The windows in our church date from 1869 to 1967.  They replaced much ruder windows, the originals placed in the construction of the present building in 1847-48.  Let us begin our brief look at the present windows along the Epistle side aisle (along Walnut Street).  Two of these date from the major church building expansion of 1872. 

The window closest to the entrance was given in memory of Joel Condit (1795-1860) and his wife Margaret (Harrison), (1800-1865), perhaps the most prominent family ever associated with Grace Church.        

Negotiations between donor and vestry had been initiated in December, 1870, when it was recorded that “A communication having been received from Bishop Doane of Albany requesting permission to place in the north side of the nave next to the transept a memorial window to the late Joel W. Condit, deceased.  On Motion it was:  Resolved, the vestry gratefully accept the offer in Bishop Doane’s communication.” 

Joel and Margaret (Harrison) Condit’s other children also joined in the effort.  The Condit children, an exceedingly interesting group, were as follows:

Mary Condit, married the Rev. Horace S. Bishop, a curate at Grace Church in 1861, who later became Rector of Christ Church, East Orange;


C(aleb) Harrison Condit (1828-1881), Vestryman at Grace Church, 1861-67;


Margaret Condit (1831-1907), never married;


Sarah Katherine Condit (1833-1907), married in 1853 William Croswell Doane (1832-1913), first Bishop of Albany and one of Bishop Doane of New Jersey;


Estelle Condit (1835/6-1907), married 1863 Thomas Talmadge Kinney (1821-1900), editor of the Newark Daily Advertiser, for whose family Kinney Street was named; vestryman of Grace Church; children married into the Frelinghuysen and Clark thread families


Alice C. Condit (1843-1877), married in 1869 Andrew Kirkpatrick (1844-1904), Judge of the U.S. District Court of the District of New Jersey, and vestryman of Grace Church, 1867-1881.

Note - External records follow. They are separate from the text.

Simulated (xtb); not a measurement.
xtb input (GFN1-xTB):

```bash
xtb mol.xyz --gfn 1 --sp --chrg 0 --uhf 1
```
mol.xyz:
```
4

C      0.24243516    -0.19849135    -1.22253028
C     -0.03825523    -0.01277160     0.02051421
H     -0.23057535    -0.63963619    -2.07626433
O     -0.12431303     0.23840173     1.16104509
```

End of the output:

The firm selected by the Condit children to execute the window was that of Lavers, Barraud, and Westlake, of London, one of the best English firms of the day, made so by the ability primarily of Nathaniel Huber John Westlake (1833-1921).

The Condit Window

The Condit window, of cathedral glass, consists of six panels, three in either light. 


In the top panel of the left light is portrayed St. Margaret, the patron saint of mothers, with the dragon at her feet and a branch in her hand.  The dragon in connection with St. Margaret represents the apocryphal legend that a dragon attempted to swallow St. Margaret, but that a cross she wore about her neck caught in the dragon’s throat. 


It is interesting to note the representation of St. Margaret in the windows of Grace Church many years in advance of the coming of the Sisters of St. Margaret to our parish.


In the top panel of the right-hand light is represented Joel the Prophet, dressed in a red mantle lined in green, bearing a scroll, the symbol of wisdom.  The coupling of St. Margaret with Joel the Prophet, at first thought a bit unusual, proves less so when it is remembered that this window is also honoring Joel and Margaret Condit. 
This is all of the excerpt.